The Barbados report begins with a long exhale of “aaaahhhhh”. I’ll spare you another travel horror story in consideration of the superb BTA guide we had. I can’t speak for other islands such as the Caymans, but Barbados is something to talk about. I went in with the expectation of seeing something different, a bit more destitute, but after learning that Tiger Woods rented out the entire Sandy Lane resort for his multi- million dollar wedding, my impression changed. Why didn’t we stay there???

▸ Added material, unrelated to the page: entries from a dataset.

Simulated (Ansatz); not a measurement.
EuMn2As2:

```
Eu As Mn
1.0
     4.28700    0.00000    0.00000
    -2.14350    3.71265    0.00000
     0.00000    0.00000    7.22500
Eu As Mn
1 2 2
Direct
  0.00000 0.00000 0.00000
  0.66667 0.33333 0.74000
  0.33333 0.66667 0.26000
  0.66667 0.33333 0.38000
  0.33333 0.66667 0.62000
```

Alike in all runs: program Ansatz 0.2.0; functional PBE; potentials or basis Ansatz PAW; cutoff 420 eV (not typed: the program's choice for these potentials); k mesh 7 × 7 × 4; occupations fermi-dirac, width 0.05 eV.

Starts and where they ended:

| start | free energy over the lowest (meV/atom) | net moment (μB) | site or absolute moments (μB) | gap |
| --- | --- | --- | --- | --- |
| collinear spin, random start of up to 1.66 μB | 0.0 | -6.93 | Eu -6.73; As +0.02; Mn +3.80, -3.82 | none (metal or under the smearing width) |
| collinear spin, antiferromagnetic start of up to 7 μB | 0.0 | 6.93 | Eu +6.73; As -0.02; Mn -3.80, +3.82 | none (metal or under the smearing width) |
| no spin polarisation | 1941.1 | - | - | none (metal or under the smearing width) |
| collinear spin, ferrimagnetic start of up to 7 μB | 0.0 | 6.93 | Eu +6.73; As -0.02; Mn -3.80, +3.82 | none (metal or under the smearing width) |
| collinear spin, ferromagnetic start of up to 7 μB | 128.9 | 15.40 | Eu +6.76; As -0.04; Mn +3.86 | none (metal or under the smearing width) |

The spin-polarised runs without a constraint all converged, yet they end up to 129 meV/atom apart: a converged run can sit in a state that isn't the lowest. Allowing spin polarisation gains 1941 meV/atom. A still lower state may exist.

I’m from Cuba and boast the best beaches in the world, like Varadero, but I’ll say the picture of Crane Beach I posted here 2 weeks ago, does not do any real justice to what I really saw! Here is the “mushroom” rock located a bit south of Bathsheba beach. I was dubbed an eco-thief for collecting a beautiful heart shaped rock from there. The safari trip through the island was guided by some crazy guy driving a 10 seater Rover who knew the island all to well and demonstrated some sexual agitation with his super descriptive mentions of termite hives and other neat things. Uh hello, I don’t need to know how desperate you are! Go get you some and stay on the path of instruction! I’m becoming a professional cook so I was taking fine note of the cuisine. Flying fish for days y’all! Scrawny little things used as bait elsewhere in the Caribbean is an everyday meal. Too good.
Between that and a decadent seared tuna with bok choy, I started thinking that maybe British influence hadn’t completely implanted itself. To say the least, these press tours are over indulgent. Fine dining, bottomless cocktails (I probably should have had atleast ONE!), wild excursions and little sleep, make for a great 4 day getaway weekend. If only realistically I could afford to stay at the hotel next door. “The House” was the face of eco-beach chic and laid back Euro flare. I’m almost ready to be married (note to an unnamed man). Brits LOVE to relocate there permanently and don’t talk much. Bajans extend themselves in a surreal manner. Talk about “found customer service as lost in the US”–pull out my chair for a trip to the loo, place my napkin on my lap, whispers of “would you like red or white wine” in my ear and escort me down the single step…a bit much for a self-professed almost celeb. Not to mention the $50 bottle of Barbadian Rum and champagne in my suite upon arrival. Yeah baby!
En breve, fine men, cool weather, great food, over the top service, snorkeling with turtles and coconut milk remind me that life in Atlanta, Ga can get better!
(Sandra, Jen, Me on Catamaran snorkeling trip)
My official story to be published in Odyssey Couluer is due on Monday so I’ve got to get to writing. You’ll have to pick the mag up in Barnes-N-Noble in Feb. in order to get more details!
No thanks to US Customs and Immigration, the champagne I was gifted will be the source of toasting to love and happiness when J gets here on Sunday!
“Ma’am…I’m waiting for the tip you were going to give me”….
Eat well, love unapologetically, pray with true intention, and take care of yourself.